Had a funny one happen yesterday. The kitchen garbage disposal was
running, but sounded like it was full of scrap iron because one of the
rivets holding a flail onto the macerating disk had loosened and let
that flail chatter against the housing, making a horrid scraping.sound.
I picked up a same brand/same size replacement disposal at HD and got it
swapped out in a record breaking (for me) 36 minutes, winning my bet
with SWMBO who scoffed when I told her she's be able to use the kitchen
sink in 45 minutes or so. (She's usually the winner, my repair project
time estimates are generally low by at least 200%.)
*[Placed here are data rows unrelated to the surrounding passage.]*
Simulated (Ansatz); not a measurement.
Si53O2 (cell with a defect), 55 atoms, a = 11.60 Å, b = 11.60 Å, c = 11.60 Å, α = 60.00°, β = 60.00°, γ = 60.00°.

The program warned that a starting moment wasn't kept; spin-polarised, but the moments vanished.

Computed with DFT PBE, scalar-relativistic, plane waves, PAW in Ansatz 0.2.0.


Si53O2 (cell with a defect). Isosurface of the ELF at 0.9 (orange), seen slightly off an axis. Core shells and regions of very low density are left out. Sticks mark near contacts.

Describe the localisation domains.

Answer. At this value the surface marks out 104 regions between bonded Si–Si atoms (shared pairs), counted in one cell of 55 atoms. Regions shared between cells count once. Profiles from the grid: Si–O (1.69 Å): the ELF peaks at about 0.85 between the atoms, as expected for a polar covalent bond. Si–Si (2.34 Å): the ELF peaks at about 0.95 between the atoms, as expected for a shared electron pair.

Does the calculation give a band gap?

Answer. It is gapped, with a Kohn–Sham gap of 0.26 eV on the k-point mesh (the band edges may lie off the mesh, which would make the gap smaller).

When I turned on the water and flipped the wall switch, the disposal
motor didn't start. After saying, "WTF?" I tried the electric can opener
which I knew was on the same circuit as the disposal. When it didn't run
either I went down to the panel and found the GFI breaker for that
circuit was tripped. I reset it and when I came back to the kitchen the
can opener worked fine. I flipped the switch for the disposal and the
GFI breaker popped again.
I checked my wiring at the disposal and to my embarrassment I found that
the stranded neutral motor lead wire hadn't "caught" in the wire nut,
and was just hidden inside it, but not connected to the supply neutral.
And, for sure none of the supply or neutral leads were contacting
gounded metal. Things were sort of tight and cramped inside the wiring
compartment of the disposal, but that's really no excuse for my sloppy
job, is it?
Anyway connecting that motor wire to the neutral side of the supply put
I'm assuming that the motor's winding to ground capacitance caused
current to flow through the supply side of the GFI which wasn't
returning on the neutral side, and that unbalance tripped the GFI.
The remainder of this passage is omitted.